Grammy’s Chinese-Style Chicken

Grammy’s Chinese-Style Chicken involves browning flour-covered chicken, stir-frying fresh vegetables, and then cooking the mixture in orange juice with soy sauce.

I first had this dish as a teenager. I was working as a playground supervisor that summer, and had had too much sun that day. I arrived home and my Mom had made a new recipe that she called Chinese-Style Chicken Wings. I was warm and famished and I can still remember how yummy it was. It became a family favourite after that and I continued to make it once I had moved away from home.
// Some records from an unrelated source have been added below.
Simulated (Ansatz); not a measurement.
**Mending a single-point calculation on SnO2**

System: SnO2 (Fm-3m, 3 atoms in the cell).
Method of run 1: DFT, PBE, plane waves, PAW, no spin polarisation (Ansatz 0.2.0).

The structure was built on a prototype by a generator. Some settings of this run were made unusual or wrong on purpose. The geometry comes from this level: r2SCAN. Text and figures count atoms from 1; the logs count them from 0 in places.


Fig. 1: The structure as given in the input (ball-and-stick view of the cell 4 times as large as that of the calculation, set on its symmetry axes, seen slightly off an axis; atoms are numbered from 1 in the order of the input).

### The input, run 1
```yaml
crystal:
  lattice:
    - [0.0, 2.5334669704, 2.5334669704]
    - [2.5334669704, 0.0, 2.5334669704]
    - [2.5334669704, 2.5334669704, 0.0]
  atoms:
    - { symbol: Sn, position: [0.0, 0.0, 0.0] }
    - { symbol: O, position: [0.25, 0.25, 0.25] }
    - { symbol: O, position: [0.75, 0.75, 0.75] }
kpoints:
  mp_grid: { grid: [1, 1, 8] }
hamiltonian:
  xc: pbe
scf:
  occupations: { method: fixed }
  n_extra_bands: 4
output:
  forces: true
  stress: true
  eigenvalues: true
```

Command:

These days, I prefer to use the boneless skinless chicken thighs, but wings would certainly fit the bill if you prefer.

Grammy’s Chinese-Style Chicken

Print Recipe
Course Main Course
Cuisine Canadian
Keyword chicken, chinese-style, rice, vegetables
Servings 4
Author Grammy

Ingredients

  • 8-12 chicken thighs - boneless, skinless
  • 1/3 cup flour
  • 1/2 tsp salt
  • 1 tbsp olive oil
  • 1 onion - large dice
  • 1 1/2 tsp sugar
  • 3 tbsp soy sauce - low-sodium
  • 1 1/2 cup mushrooms - sliced
  • 1 1/2 cup orange juice
  • 2/3 cup chopped celery
  • 1 bell pepper - sliced in strips and then cut in bite-sized pieces
  • 1 cup broccoli florets - or zucchini sliced diagonally

Instructions

  • Mix the flour and salt in a plastic or paper bag, and shake the chicken thighs in the mixture. Set aside the chicken and dispose of the extra flour.
  • Heat oil in a large frying pan on high heat until it is shimmering. Add the chicken a few pieces at a time and brown nicely on all sides. Remove to a clean plate as the pieces are browned.
  • Once all the pieces have been browned, add the onion to the frying pan and cook over medium heat until the onion is translucent.
  • Add the chicken back to the pan and turn up the heat a bit.
  • Drizzle the chicken with the soy sauce and sprinkle on the sugar.
  • Stir-fry for a few minutes, until golden. Be careful: sugar burns easily!
  • Add the mushrooms and orange juice to the pan and simmer, covered, for about half an hour.
  • Add the rest of the vegetables, half a teaspoon of salt and a good grinding of pepper. Cover again and cook for about seven minutes.
  • If the sauce appears too runny, thicken with a mixture of 1 tbsp of cornstarch and 2 tbsp of water.
  • Serve with steamed rice.

Easy Steamed Rice

Print Recipe
A no fail perfect way to prepare rice
Course Side Dish
Cuisine Canadian
Keyword rice
Cook Time 30 minutes
Servings 2
Author Grammy

Ingredients

  • ½ cup uncooked rice - makes 1 cup of cooked rice
  • ½ tsp salt
  • 3 to 4 cups water or chicken, beef or vegetable broth

Instructions

  • Bring the water and salt to a rolling boil. Add the rice and stir it to prevent it from sticking to the bottom. Cook the rice in the boiling water for 10 minutes.
  • Drain the rice into a strainer and then fill the bottom of the saucepan that you just used with about 2 – 3 inches of water. Place the strainer on the saucepan (ensure that the rice is not sitting in water. Cover the strainer and bring the water to a boil (steaming the rice). Cook for at least 20 minutes, but can continue to steam it until it is ready to be eaten. To increase the number of servings, just add more rice to the boiling water and follow the other steps.
    Easy Steamed Rice

Variation 1

  • I will often cook some onions and mushrooms in a small frying pan and add them to to the cooked rice before serving. Sometimes I just add a tablespoon of butter to the rice and stir it in.

Variation 2

  • If you would like to cook brown rice, increase the initial cook time in the water from 10 to 14 minutes and then steam it until it is tender.

Variation 3

  • Cook the rice in chicken, beef or vegetable broth instead of water for the first 10 minutes and then steam over water as described above.